Hip-hop has influenced the show and my act because it's so much about narrative storytelling. I love that. It’s about painting a picture of "this where I’m from, this is where I’ve gone and this is what I want out of the world."

SD: What was it like meeting Jon Stewart for this first time? People fantasize about that.

HM: Like dude, New York City, Hollywood, these things seem a million miles away. Number two, Steve Carrell, Steven Colbert, Rob Corddry these guys seem, they seem light years away like it’s like I don’t know how do you even do that? You know, you can’t even conceive the idea of ever even meeting them and so I used to watch the show growing up and was like, "Wow, this is incredible." And what I loved about it was how funny it was, but how it also moved the national dialogue forward. 

You have this vision of Jon and the thing that changed it was when I saw him in person. He stepped into the light on The Daily Show set when I was testing for the show. He’s shorter than I thought and he hadn’t shaved, so he had scruff on his face. And, dude, it was like I looked up and I was like, "Dad?"

He is one of the biggest mentors of my life. I wouldn’t be where I am if it wasn’t for him. He took a chance on me and, to take it back to hip-hop, he gave me the Roc-A-Fella chain. That chain changed my life. He’s the best. Really, who you see on-camera, this person who’s really kind, considerate, caring, and sensitive, is the way he is off camera. It’s not a farce at all.

SD: When did you decide to become a comedian? Who were some comedians that inspired you?

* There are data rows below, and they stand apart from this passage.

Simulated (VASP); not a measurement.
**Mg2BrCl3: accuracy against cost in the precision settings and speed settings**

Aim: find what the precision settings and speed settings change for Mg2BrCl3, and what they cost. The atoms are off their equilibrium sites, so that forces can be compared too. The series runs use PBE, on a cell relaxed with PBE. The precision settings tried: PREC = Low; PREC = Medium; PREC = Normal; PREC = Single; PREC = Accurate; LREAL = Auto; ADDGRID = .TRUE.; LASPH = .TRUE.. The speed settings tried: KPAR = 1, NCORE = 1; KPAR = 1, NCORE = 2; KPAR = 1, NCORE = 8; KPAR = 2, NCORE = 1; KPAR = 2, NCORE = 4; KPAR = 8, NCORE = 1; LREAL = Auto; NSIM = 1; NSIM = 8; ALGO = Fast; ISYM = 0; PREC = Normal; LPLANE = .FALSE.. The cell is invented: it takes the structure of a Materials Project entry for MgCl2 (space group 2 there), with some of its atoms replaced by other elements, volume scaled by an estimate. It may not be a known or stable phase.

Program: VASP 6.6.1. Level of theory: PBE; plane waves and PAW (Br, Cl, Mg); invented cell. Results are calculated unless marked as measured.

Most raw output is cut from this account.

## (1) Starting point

HM: Chris Rock and Greg Giraldo, may he rest in peace. To me, the reason why I loved comedy specifically and why I love doing what we do at The Daily Show is the fact that to me the great comedians are great at speech and debate. They are phenomenal at presenting an argument and then providing evidence as to why you should believe their argument. So Chris Rock, Giraldo, these guys were great at being like, "Okay, here’s my hypothesis. You don’t believe me? Let me provide some evidence, here, here, here and here."

And they were able to distill really, really esoteric and tough concepts and boil them down to their core essence. Or, they were able to go, "Hey, here’s something none of you guys have really seen and allow me to paint a picture for you," and then everyone in the audience goes, "Yes, that’s so true." 

They’ll do one of those two things or both of those things, and when a comedian does that, you’re just like, "Oh my God, this is incredible." And as soon as I saw Chris Rock’s special, Never Scared, in college, I was like, I want to do comedy. I want to do this.

SD: What are some issues that you think deserve more coverage on 'The Daily Show?' What are some things 'The Daily Show' could be doing differently?

HM: One thing that I think that we’re doing in this new era, which is really, really cool, is we’re expanding more into the digital space. We’re doing this just by virtue of the fact that we’re still a television show and we only have 22 minutes to play with. There are certain field pieces that we’ve done in the past where we wish we could do a deeper dive. And now, we're able to do that online. Those things don’t get to always make it into Act Two of the show and you just have to cut for time. That’s been really, really, really, really, really cool. 

Also, what’s great is that Trevor [Noah] wants to really double down on the idea of us being The Avengers. He’s like, "Bring the stories that you want to bring to the forefront." So I was like, "Look man, I love sneakers."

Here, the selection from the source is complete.